Al-Barbari and his family had to leave their home in Al-Zahraa city in northern Gaza after it was bombed by the Israeli military. They moved south to Khan Yunis, and for the last six weeks have been living in a tent in a United Nations-run shelter.
He shares the tent with his other relatives, three families crammed in together. The conditions are bleak, he said. Al-Barbari said food and water are scarce, and his tent was even flooded with sewage.
"To be honest, I am having a crisis," he said.
He is not alone. The UN estimates there are now 1.9 million people displaced across Gaza, the equivalent to 86% of its population. Pictures on social media Thursday morning show crowds in the thousands gathered outside UN facilities, people queuing for hours to try and get some food.

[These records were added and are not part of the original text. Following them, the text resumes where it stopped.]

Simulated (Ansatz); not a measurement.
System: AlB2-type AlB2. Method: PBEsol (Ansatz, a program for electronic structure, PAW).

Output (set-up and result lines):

Almost two months in, the Israel-Hamas war has left much of Gaza destroyed. At least 17,177 people have been killed and 46,000 wounded in the Gaza Strip, according to Gaza's Hamas-run Ministry of Health. In Israel, at least 1,200 have been killed and 6,900 injured, with 138 Israeli hostages still in Gaza, according to Israeli officials. The Israeli military is continuing its operations into Gaza, in retaliation for the Oct. 7 surprise terror attacks by Hamas, and is now focusing on its second largest city, Khan Yunis.
Since the Israeli military restarted its bombing campaign against Gaza last Friday following the end of a temporary truce with Hamas, very little aid has been able to get through, officials said.
"Heavy bombardment and resumption of military operation have made the situation in Gaza desperate," the UN relief agency UNRWA posted on X Thursday, "Conditions required to deliver aid DO NOT exist. UNRWA shelters are OVERFLOWING. There is NOT ENOUGH aid to meet the overwhelming needs."
"It is suffering upon suffering," Tamer Muhammad Wafiq Younes, 26, told ABC News. He is one of the relatives who shares a tent with the Al-Barbari family in the Khan Younis UNRWA shelter. The accountant described the cold at night, and how he worried for his little nieces. "Any drop of water gets into the tent quickly," he said.
Younes, like many Gazans, has moved several times since Israel retaliated against Hamas. He was distressed by the news that the Israeli military have now designated the city of Khan Yunis as a "dangerous combat zone," dropping leaflets last Friday urging people to "evacuate immediately and go to the shelters in the Rafah area," on the border with Egypt.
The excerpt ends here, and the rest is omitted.